I’ve been really enjoying the new Total Mixology site, and really appreciate having access to your apps via the web so I can use them on my Android phone.
I have a feature request that may be simple, or may be incredibly difficult (my web development skills have 20 years of rust).
How difficult would it be to adapt it to be a progressive web app, so it can behave more like device-native software even though it’s still a website? I’ve noticed lost of sites offering this recently (including this very Discourse forum), and it really improves the user experience.
A “progressive web app” is an amorphous collection of ideas and strategies. The overall notion dates back at least to the pre-App Store iPhone. (For about fifteen minutes, Apple thought that was how third parties were going to create apps for their new product.)
Some of these ideas have non-trivial architectural implications, and others are just accumulations of UX refinements. I do not have a development team—it’s just me. In the short term, my limited resources are probably best applied to improving mobile UX as much as I can within the existing constraints of Total Mixology, the web site.
Please share any pain points and I will prioritize those!
Oh don’t get me wrong, I think the site is pretty great as-is!
I assume any kind of offline capability or caching would be the biggest lift, and while that would be awesome, I don’t know that it would be my highest priority given how and when I normally use the site.

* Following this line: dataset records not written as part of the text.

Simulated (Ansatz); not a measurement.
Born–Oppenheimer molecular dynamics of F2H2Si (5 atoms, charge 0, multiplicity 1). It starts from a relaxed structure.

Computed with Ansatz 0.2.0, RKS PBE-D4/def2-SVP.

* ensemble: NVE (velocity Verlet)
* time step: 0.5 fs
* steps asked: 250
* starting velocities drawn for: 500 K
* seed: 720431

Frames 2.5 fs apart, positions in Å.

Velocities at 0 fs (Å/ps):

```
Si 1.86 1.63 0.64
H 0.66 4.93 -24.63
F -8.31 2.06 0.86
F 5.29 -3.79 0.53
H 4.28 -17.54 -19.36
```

What would make a big difference in the mobile user experience (and seems to only require a few lines of json to set up) is setting the display-mode to standalone, so that the url bar and other browser ui doesn’t take up a bunch of the screen. It seems like the site navigation is already set up in a way that users wouldn’t need the forward/back buttons to get around. But I haven’t read all of the documentation to know if there’s more to it than that.